Before I get into the details of this post, let me point this out: the implication here is that the dozens of market anarchists on this site are too stupid or blindly dogmatic to have considered the objections herein, and yet have come to the conclusion that anarchy is the best way to organize a society. Even though these objections are so basic and obvious that it is impossible for us not to have encountered them, we are supposed to have been incompetent to address them, and so we are now being instructed by someone who is, by implication, far more capable an intellecutal than we.
I think that is one of the inherit problems of anarchy. In theory it is great but the realities of it are more than challenging. Will Rogers compared communism to prohibition. “ It’s a good idea it just don’t work” and I think the same comparison applies to anarchy as well.
First, an idea that doesn't work is not a good idea. Communism and prohibition didn't work because they are contrary to human nature. They are both expressions of the same fallacious idea: that people are too stupid and wicked to control their own lives, so some other people, who are necessarily also stupid and wicked, must be empowered to rule over them. It is extremely relevant to note that this is the very premise on which all justifications for the state are based.
Anarchy is always one argument away from things turning into ochlarchy.
Unfounded assertion. Please explain your reasoning.
The Free Danes in medieval England was about as close to an anarchist system as has been tried.
Actually, the Icelandic goðorð system, the Irish túatha under the Brehon laws, the Pennsylvanian Quakers, and the American frontier were far more anarchic, as they had no monopoly state to organize them. The Free Danes did, even though it was limited in scope and power.
If such a system would work in our style of democracy is more than questionable. I say probably not.

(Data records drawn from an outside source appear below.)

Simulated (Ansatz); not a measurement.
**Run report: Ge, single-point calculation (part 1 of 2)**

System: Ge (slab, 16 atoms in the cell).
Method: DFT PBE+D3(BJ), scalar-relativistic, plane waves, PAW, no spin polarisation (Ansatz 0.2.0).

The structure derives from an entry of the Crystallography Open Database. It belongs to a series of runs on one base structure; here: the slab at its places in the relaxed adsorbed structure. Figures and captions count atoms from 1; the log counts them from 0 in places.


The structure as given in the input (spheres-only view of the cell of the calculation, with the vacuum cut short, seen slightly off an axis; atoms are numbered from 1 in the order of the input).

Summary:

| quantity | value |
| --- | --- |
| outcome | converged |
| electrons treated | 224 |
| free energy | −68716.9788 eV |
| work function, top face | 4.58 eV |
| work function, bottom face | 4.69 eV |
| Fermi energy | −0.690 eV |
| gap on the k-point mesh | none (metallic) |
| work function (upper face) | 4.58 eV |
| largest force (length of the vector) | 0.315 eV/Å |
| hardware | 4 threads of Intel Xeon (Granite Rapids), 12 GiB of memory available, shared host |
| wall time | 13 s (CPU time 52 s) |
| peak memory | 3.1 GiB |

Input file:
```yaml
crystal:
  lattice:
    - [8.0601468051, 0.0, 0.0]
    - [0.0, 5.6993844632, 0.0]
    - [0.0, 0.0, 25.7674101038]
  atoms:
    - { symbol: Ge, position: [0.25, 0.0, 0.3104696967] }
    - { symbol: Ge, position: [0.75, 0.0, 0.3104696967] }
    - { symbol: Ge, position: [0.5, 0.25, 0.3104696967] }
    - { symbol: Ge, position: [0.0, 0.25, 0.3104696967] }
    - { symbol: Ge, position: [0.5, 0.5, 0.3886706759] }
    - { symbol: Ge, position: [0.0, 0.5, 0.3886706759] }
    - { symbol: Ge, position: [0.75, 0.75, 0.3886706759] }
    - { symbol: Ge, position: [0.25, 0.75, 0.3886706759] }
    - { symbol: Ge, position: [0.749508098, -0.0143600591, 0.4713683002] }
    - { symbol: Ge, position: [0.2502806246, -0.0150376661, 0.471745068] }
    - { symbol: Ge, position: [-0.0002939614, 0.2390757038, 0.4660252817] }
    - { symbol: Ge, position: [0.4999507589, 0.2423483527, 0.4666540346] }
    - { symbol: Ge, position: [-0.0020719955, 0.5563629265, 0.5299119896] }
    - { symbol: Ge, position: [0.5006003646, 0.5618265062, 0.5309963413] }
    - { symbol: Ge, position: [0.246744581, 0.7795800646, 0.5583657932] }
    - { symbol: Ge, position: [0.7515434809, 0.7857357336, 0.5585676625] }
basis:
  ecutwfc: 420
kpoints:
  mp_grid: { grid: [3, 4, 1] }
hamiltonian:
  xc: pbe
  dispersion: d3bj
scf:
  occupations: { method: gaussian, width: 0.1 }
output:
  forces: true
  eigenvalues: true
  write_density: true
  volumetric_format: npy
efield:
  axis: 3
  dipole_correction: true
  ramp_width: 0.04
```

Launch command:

And you'd be right. Democracy is entirely unsuitable to the protection of individual rights, as it is not based on any particular moral principles. In fact, it is exclusive to any moral principles whatsoever except for "might makes right". Or inversely, if a government were to be founded upon any moral principle (which by definition would attempt to describe an "ought" applicable to all persons at all times in any situation), any democratic power would inevitably lead to actions by the government which would contradict it, rendering such government illegitimate. Furthermore, if a people were capable of discovering moral principles in the first place, then they would need no organization of government to do so. In either case, democracy is incapable of rendering justice or protecting liberty, which are the only stated purposes of government in the first place.
I don’t think the majority of people would accept it particularly in an electoral democracy. I personally don’t favor electoral governments. I think sortitional methods are much more representative of the people.
That doesn't make sortition a just or moral means of governance. All governments, representative or otherwise, are founded on the assumption that the very people who are incapable of ruling themselves must be empowered to rule others. This is a blatant contradiction, which is to say, objectively wrong. Which leaves the state-defender to categorize people into seperate classes of: the political order, who are assumed to be intellectually and morally qualified to control a monopoly on legalized violence; and everyone else, who are assumed to be too stupid and wicked to hold the same power.
This is also a blatant contradiction, as human morality is universal to all persons, making such categorization absurd. But even if it were possible to make such distinctions, the state-defender must empower the enlightened, morally superior class to
choose themselves, as the intellectually and morally bankrupt masses are, by nature, incapable of choosing them. And here we run into further contradictions. All human experience has shown that leaders, either self-appointed or elected, disagree with one another. This means that only
some of those capable to rule are, in fact, capable to rule. Which means that there must be a further distinction within the political order. Perhaps a hierarchy of good-ness and intelligence, which renders some more worthy of rulership than others. But since we, the wicked, dumb masses are incapable of determining their worthiness (because if we were not so incapable we would have no need of their rule), we must leave the better rulers to determine their own worthiness within their own class, and exclude others from the power which they must possess. Because since they alone are smart enough, good enough, and
right enough to rule, they must have the exclusive power to do so.
So all arguments for government are, in fact, arguments for unilateral despotism. Of course, people know instinctively that this is falsehood. Yet they are not willing to face the opposite conclusion: that people are intellectually and morally capable of governing themselves, and of dealing fairly and effectively with the few who attempt to dominate others. Such a condition would be anarchy, after all - and the state-defender begins his argument from the
assumption that anarchy is a bad thing.
So since the logical conclusion of liberty is rejected without examination, and since the logical conclusion of absolute tyranny is intolerable to the human mind and spirit, we instead live in a world of total moral contradiction. We have a little bit of democracy, a little bit of autocracy, and a nod and a wink to rights and justice. But in the end it leads to the same place that all moral inconsistency leads: a condition of "might makes right", which in practice is nothing more than slavery.